In each panel above, the top plot shows the estimated curve overlaid on data, and the bottom plot shows the posterior distribution of the threshold parameter.
Mixture extension#
The curves look good overall, except for participant P1 and muscle FCR, where the growth rate seems to be biased by a few data points. This can be addressed with a mixture model. To enable it, we can add the following line at the end of the model-building code:
# Enable mixture model
model.use_mixture = True
Accessing parameters#
Each participant, muscle combination is assigned a tuple index, which can be used to access the curve parameters, which are stored in the posterior
dictionary as NumPy arrays.
Here we show how to access the threshold parameter.
from hbmep.util import site
# Threshold parameter
a = posterior[site.a]
Shape of a: (4000, 3, 2)
First dimension corresponds to the number of samples: 4000
Second dimension corresponds to the number of participants: 3
Last dimension corresponds to the number of muscles: 2
By default, we have 4000 posterior samples (4 chains, 1000 samples each). We can set more chains or samples by updating the model-building code:
# Use 10 chains, 2000 samples each, for a total of 20,000 samples
model.mcmc_params = {
"num_chains": 10,
"thinning": 1,
"num_warmup": 2000,
"num_samples": 2000,
}
The other curve parameters can be accessed similarly using their keys.

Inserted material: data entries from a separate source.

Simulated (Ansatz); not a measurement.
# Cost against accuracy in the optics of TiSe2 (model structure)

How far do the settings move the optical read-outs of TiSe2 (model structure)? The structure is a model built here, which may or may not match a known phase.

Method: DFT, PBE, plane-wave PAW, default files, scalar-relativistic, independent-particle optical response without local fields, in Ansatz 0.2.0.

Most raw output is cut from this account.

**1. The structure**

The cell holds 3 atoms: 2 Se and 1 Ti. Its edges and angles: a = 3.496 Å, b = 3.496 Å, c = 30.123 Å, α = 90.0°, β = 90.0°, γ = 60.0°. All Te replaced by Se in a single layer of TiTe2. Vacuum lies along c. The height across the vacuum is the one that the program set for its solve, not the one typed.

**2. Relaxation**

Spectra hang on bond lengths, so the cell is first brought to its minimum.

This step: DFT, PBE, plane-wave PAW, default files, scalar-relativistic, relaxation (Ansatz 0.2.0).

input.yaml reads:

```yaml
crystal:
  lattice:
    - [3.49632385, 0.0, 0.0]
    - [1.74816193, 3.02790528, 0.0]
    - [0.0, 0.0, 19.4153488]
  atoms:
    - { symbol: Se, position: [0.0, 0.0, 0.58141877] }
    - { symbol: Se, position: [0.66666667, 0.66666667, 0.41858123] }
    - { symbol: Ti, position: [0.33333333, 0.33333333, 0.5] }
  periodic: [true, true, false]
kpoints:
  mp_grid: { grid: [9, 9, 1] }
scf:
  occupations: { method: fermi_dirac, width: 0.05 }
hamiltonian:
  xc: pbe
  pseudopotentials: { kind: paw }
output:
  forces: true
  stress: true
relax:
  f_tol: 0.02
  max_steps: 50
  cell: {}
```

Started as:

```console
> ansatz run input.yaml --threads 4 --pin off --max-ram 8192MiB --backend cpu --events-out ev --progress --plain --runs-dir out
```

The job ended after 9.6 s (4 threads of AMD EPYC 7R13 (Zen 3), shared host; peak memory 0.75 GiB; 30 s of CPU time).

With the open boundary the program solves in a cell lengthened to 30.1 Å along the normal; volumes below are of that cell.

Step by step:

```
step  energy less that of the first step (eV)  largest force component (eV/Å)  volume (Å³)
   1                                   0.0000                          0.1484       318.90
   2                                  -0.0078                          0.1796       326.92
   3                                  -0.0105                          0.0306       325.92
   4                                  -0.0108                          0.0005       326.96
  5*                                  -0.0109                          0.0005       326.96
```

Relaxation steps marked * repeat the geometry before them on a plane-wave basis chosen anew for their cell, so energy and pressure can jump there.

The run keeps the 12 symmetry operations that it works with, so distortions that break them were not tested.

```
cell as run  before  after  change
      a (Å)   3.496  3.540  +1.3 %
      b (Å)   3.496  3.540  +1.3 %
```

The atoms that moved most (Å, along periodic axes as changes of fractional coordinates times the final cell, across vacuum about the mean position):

print(f"{site.b} controlds the growth rate")
print(f"{site.g} is the offset")
print(f"({site.g} + {site.h}) is the saturation")
b controlds the growth rate
g is the offset
(g + h) is the saturation
Saving the model#
We can save the model, posterior samples, and other objects using pickle for later analysis.
import pickle
# Save the model
output_path = os.path.join(current_directory, "model.pkl")
with open(output_path, "wb") as f:
pickle.dump((model,), f)
print(f"Saved model to {output_path}")
# Save the dataframe, encoder, and posterior samples
output_path = os.path.join(current_directory, "inference.pkl")
with open(output_path, "wb") as f:
pickle.dump((df, encoder, posterior,), f)
print(f"Saved samples to {output_path}")
# Save the MCMC object
output_path = os.path.join(model.build_dir, "mcmc.pkl")
with open(output_path, "wb") as f:
pickle.dump((mcmc,), f)
print(f"Saved MCMC object to {output_path}")
Using other functions#
Alternatively, we can use other functions to estimate the recruitment curves. The following choicej are available:
logistic-4, also known as the Boltzmann sigmoid, is the most common function used to estimate recruitment curves
logistic-5, is a more generalized version of logistic-4
rectified-linear
If estimating threshold is not important, we recommend using logistic-5 over logistic-4, which has a much better predictive performance.
For example, to use logistic-5 function, we need to update the model-building code and point to it, and rest of the tutorial remains the same.
# Set the function to logistic-5
model._model = model.logistic5